SpaceX, a technology giant founded by Elon Musk, is known to have secretly submitted disclosure data to the U.S. Securities and Exchange Commission (SEC) ahead of its initial public offering (IPO). SpaceX could seek a valuation of $1.75 trillion, according to Bloomberg, citing anonymous sources.
SEC rules allow private companies to confidentially file their IPO registrations 15 days before they begin marketing their stock to public investors to receive private feedback from the agency. The company also lined up an unusually large number of 21 banks to manage the massive IPO, internally code-named “Project Apex,” Reuters reported Tuesday.
The company expects to raise $75 billion, which would make it the largest IPO in history, far surpassing the $29 billion that oil giant Saudi Aramco raised in 2019. As a private company, SpaceX has raised about $10 billion.
Founded in 2002, SpaceX is the world’s leading space company, flying reusable rockets and spacecraft and operating Starlink, a 10,000-satellite communications network. Musk brought Silicon Valley culture to the staid world of space contracting and disrupted the sector, creating a new industry for private technology and sparking a boom in space startups.
Last February, SpaceX acquired Musk’s xAI in a deal that valued the company at $1.25 trillion. The conglomerate now includes xAI, Musk’s cutting-edge generative AI lab, and X, the social network formerly known as Twitter.

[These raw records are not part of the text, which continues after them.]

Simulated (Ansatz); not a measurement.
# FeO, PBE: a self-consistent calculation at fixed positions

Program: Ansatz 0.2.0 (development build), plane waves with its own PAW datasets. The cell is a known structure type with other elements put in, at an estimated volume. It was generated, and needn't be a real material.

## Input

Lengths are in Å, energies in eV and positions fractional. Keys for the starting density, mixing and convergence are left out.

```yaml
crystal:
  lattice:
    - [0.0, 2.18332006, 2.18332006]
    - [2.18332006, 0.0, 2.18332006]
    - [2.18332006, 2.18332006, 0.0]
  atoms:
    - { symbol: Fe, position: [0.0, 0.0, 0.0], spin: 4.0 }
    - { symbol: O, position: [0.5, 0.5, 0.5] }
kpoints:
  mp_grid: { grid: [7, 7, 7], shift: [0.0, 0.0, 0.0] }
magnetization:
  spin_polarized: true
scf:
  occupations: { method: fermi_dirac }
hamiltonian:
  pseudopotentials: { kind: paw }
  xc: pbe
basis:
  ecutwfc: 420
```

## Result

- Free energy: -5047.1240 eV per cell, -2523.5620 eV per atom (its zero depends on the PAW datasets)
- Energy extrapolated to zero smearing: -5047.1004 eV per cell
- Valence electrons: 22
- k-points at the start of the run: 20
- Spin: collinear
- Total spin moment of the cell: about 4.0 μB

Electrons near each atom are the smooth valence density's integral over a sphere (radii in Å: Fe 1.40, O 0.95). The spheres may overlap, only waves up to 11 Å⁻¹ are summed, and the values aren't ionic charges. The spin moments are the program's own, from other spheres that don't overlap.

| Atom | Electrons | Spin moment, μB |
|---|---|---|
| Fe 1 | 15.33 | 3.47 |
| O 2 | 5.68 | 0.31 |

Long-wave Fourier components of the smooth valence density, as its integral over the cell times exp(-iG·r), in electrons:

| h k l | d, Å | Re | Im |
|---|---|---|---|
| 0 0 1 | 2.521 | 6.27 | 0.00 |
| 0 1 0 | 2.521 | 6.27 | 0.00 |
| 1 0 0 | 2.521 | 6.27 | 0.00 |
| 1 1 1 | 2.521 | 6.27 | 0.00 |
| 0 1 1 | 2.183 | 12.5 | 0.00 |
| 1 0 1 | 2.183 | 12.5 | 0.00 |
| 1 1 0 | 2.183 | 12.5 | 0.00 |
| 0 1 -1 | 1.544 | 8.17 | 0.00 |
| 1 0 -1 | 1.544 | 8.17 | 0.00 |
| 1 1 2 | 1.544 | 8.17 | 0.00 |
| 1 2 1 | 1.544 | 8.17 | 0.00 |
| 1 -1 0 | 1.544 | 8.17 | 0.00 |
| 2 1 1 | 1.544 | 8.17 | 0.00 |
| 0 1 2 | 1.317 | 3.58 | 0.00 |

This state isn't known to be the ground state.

Musk has said for years that SpaceX wouldn’t go public until its spacecraft reaches Mars, but voracious demand for capital has changed that equation even as the company resets its ambitions to target the moon. In recent months, Musk has said the company will build a network of one million data center satellites in space, to be built and launched from Earth’s nearest neighbor.
SpaceX needs billions of dollars to build Starship, a fully reusable heavy-lift rocket that is central to its future business plans and NASA’s hopes of beating China and reaching the moon. It buys spectrum and replenishes Starlink satellites as they age. Pay for the compute required to build and run xAI’s deep learning models.